It also said Trump committed to unspecified “security guarantees” for Pyongyang, and to “lift sanctions against it.”
Differences
The last point was noteworthy since it went further than Trump did in his public comments during and after the meeting.
Trump said sanctions would stay, at least until the isolated nation moved to give up its nuclear arsenal. But there have been slight differences in recent comments among senior US officials as to whether that means North Korea must first complete denuclearization—and have it verified—or if some goodwill steps would be enough.
Trump himself indicated some wiggle room, saying sanctions relief could come even before the “complete denuclearization of the Korean Peninsula”—however that’s ultimately defined by both sides—is verified.
“I hope it’s going to be soon,” he said on Tuesday at an hour-long briefing. “At a certain point, I actually look forward to taking them off.”
The White House didn’t immediately respond on Wednesday to a request for comment on the KCNA report.
Thin on detail
The statement signed on Tuesday by Trump and Kim—after the first meeting between sitting leaders of the two countries ever—was thin on detail, besides repeating North Korea’s promise to move toward complete denuclearization and Trump’s promise of a security guarantee.
It mentioned a plan for senior officials, led on the US side by Secretary of State Mike Pompeo, to keep talking.
Trump several times said there were things he and Kim talked about, and agreed on, that were not contained in the formal document.
That included the US decision to halt its drills, although it’s unclear which ones and for how long.
Trump added that Kim told him separately that North Korea had dismantled a missile engine test site. So if any promises were made on sanctions, they were not made publicly.
Japanese, China pressures
Trump faces Japanese pressure to keep sanctions in place, and a push by China to lift them.

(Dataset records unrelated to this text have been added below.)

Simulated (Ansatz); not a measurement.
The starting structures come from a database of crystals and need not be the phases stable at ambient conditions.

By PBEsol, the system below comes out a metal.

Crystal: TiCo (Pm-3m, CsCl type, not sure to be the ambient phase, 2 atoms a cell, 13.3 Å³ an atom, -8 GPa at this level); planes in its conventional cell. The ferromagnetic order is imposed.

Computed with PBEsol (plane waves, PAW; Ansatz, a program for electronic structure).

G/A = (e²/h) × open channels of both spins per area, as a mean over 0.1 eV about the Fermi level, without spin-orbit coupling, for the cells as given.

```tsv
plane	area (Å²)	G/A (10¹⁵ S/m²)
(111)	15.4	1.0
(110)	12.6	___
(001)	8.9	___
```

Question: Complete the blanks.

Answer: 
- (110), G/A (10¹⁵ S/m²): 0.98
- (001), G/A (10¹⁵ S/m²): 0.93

A Chinese official already signaled the country might ask the United Nations to lift or adjust the penalties, the basis for the “maximum-pressure” campaign Trump has used to push Kim toward disarmament.
China, as North Korea’s neighbor and most important trading partner, also could provide relief to Kim by throttling down sanctions enforcement on its own.
The sanctions “need to stay in place until North Korea verifiably and irreversibly dismantles its nuclear arsenal,” said Andrea Berger of the Middlebury Institute of International Studies at Monterey. “But there’s a certain amount of political flexibility in sanctions relief in an era where Trump is at the helm.”
Sanctions hurt
There is evidence that sanctions have hurt North Korea. And besides the UN penalties, which were beefed up under Trump, countries like Japan, South Korea and the US have their own unilateral sanctions. Kim has also spoken this year of his desire to modernize North Korea’s tiny agriculture-based economy, which has very little manufacturing and few links with the outside world.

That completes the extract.